I’m developing a statistical model to understand how changes in website clicks (which are necessary for later bookings) relate to actual bookings in various experiments. My goal is to create a generative model.
To start, I’ve been simulating data in R to reflect possible outcomes from different experimental actions on clicks and bookings. This is an attempt to mirror real-life variations in these metrics. Here is the initial code for my simulation:
library(tidyverse)
# Simulation Parameters
n <- 1000 # Number of observations
se_click <- 50 # Standard error for clicks
se_book <- 40 # Standard error for bookings
conversion_from_click_to_book <- 0.5 # Average conversion rate from clicks to bookings
# Simulated Data
simulated_data <- tibble(
real_click = rnorm(n, 0, 100), # Actual clicks (normally distributed)
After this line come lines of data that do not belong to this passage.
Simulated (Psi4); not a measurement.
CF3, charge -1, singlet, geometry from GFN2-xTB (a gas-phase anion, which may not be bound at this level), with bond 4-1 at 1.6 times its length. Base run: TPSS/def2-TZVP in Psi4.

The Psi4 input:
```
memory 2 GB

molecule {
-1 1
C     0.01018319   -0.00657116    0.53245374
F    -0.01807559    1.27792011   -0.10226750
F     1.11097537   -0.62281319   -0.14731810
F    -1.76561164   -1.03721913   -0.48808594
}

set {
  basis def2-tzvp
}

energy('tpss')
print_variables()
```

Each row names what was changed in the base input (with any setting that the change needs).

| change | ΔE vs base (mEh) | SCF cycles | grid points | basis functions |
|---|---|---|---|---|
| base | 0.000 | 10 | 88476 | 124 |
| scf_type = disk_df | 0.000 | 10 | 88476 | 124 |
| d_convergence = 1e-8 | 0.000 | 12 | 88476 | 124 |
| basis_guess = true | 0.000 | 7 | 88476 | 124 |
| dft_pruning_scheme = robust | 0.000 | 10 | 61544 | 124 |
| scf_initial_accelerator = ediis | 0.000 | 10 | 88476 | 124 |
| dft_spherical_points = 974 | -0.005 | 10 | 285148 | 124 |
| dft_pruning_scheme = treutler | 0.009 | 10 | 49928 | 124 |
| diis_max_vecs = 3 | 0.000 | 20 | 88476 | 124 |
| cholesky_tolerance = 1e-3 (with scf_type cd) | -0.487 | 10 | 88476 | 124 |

observed_click = rnorm(n, real_click, se_click), # Observed clicks with added noise
real_book = rnorm(n, conversion_from_click_to_book * real_click, 30), # Actual bookings (based on clicks)
observed_book = rnorm(n, real_book, se_book) # Observed bookings with added noise
)
I think my current simulation lacks a way to show that clicks and bookings are still related through noise, as they should be correlated even without a direct impact. This idea is supported by this paper. I’m looking for advice on how to improve my model to accurately reflect these relationships. Any feedback on my approach and the correctness of my current model would be very helpful. Thanks!
P.S. I hope it’s okay that I’m posting this here since I’m not using STAN yet. Let me know if I should (re)move the post. Thanks!